Everyone’s telling writers to build their platforms. Reach out to your readers. Market yourself. The go to solution for most authors is Twitter. Yet if you’ve never used it, the whole experience can seem overwhelming. I started in earnest last April. Through hard work and plenty of tweeting, I went from 8 followers to 215 followers in just a month. It can be done without ruffling feathers or becoming a spammer.
This is the easiest part. Click over to twitter.com and sign up. Choose a username. Some folk will pick a fancy handle that they think is clever. I hew to something that sounds more like you as writer. With new Twitter, the concept I moot. Twitter displays your real name first and then your twitter username.

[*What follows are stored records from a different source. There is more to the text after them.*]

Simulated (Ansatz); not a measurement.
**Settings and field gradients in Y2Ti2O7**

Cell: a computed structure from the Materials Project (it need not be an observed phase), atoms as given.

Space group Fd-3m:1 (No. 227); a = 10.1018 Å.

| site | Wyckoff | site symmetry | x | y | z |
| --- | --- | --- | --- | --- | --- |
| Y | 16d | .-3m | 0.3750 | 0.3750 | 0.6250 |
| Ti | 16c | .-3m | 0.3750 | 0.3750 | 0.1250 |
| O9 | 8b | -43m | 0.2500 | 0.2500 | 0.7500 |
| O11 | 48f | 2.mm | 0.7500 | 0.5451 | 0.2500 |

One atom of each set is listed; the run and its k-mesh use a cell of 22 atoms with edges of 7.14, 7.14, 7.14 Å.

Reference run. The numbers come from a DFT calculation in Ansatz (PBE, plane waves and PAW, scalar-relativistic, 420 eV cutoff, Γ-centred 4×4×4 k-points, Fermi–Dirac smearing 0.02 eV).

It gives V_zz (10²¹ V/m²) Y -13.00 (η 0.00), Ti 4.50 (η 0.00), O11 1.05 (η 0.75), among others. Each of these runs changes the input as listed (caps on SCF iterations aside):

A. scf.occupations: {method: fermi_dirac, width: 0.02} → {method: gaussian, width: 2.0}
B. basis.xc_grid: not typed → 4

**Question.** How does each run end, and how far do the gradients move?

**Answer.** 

Your username will have the @ symbol in front of it. This is important as it’s the only way to directly contact other tweeps. Without a username, you’d be shouting everything out for all to hear.
Tweets and Hashtags
These are the life blood of the twitter universe. Tweeting is a simple 140 post about anything. As a writer, your tweets will most likely be how many words you’ve typed today.
A tweet will go out into the universe, but typically no one will see it. How can this be? Because you didn’t tell anyone you were writing it. Wait, you say, if the whole universe can see it, then how come I don’t get a response? Mostly because people can’t find your tweet. There are 300 million users. Who’s going to find you?
If you have a followers, then they can see your tweets on their stream. But as a newbie, you’re unlikely to have any followers. Therefore, you need hashtags. Hashtags use the # symbol to make a word searchable. For example, #write clues readers in that your tweet will be about writing.
Common hashtags for writers:
#IAHB (Indie Author Hand Book: Tips for independent authors)
More writer hashtags
You can combine multiple hashtags in one tweet. For example, say you’re writing and just passed the 10,000 word mark. Your tweet might read:
Just passed 10K on WIP. So excited. #amwriting #wordcount
Be sure to avoid putting a period on the end of the hashtag as this will change it.
Retweets and Abbreviations
One way to build readership and get more people to read your tweets is through retweeting. A retweet takes another person’s awesome tweet and sends it back out to the twitterverse. Basically, you’re saying that someone’s tweet was so awesome, everyone should read it.
The trouble is, you only ave 140 characters to tweet. If people want to retweet you, they may not be able to. If you use ALL of your 140 characters in your tweet, there’s no room for a retweet. A retweet adds RT @username to your original tweet. For example:
Just attended writing conference in San Diego. Speed dated with agents. I met with four agents, 10 minutes at a time. They asked for my MS.
A retweet would look like this:
RT @username Just attended writing conference in San Diego. Speed dated with agents. I met with four agents, 10 minutes at a time. They asked for my MS.
Now it’s 152 characters, and that’s too many.
Ideally, you should make your tweets about 120 or 125 characters. This allows for multiple retweets.
You can also save space using abbreviations:
WIP (work in progress)
POV (point of view)
YA (young adult)
MG (middle grade)
DM (direct message)
TY (thank you)
SO (shout out)
Mentions and Direct Mentions
Mentions are your way to have a semi-private conversation. Mentions are also a way to build followers and readership. When you mention someone, you send a message just to that person. However, people who follow both people will be able see this message and possibly jump in. For example:
@username What did you think of Apple’s new release?
If you move the @username anywhere by at the start, then everyone can see this tweet. That way, you could respond to a person, but make your response public. I reserve this for responses that are witty or interesting.
Apple’s crushing Amazon with it’s new publishing program. @username
If you want to send someone a message that’s completely private, you use a direct message or DM. Only the recipient can read this and respond.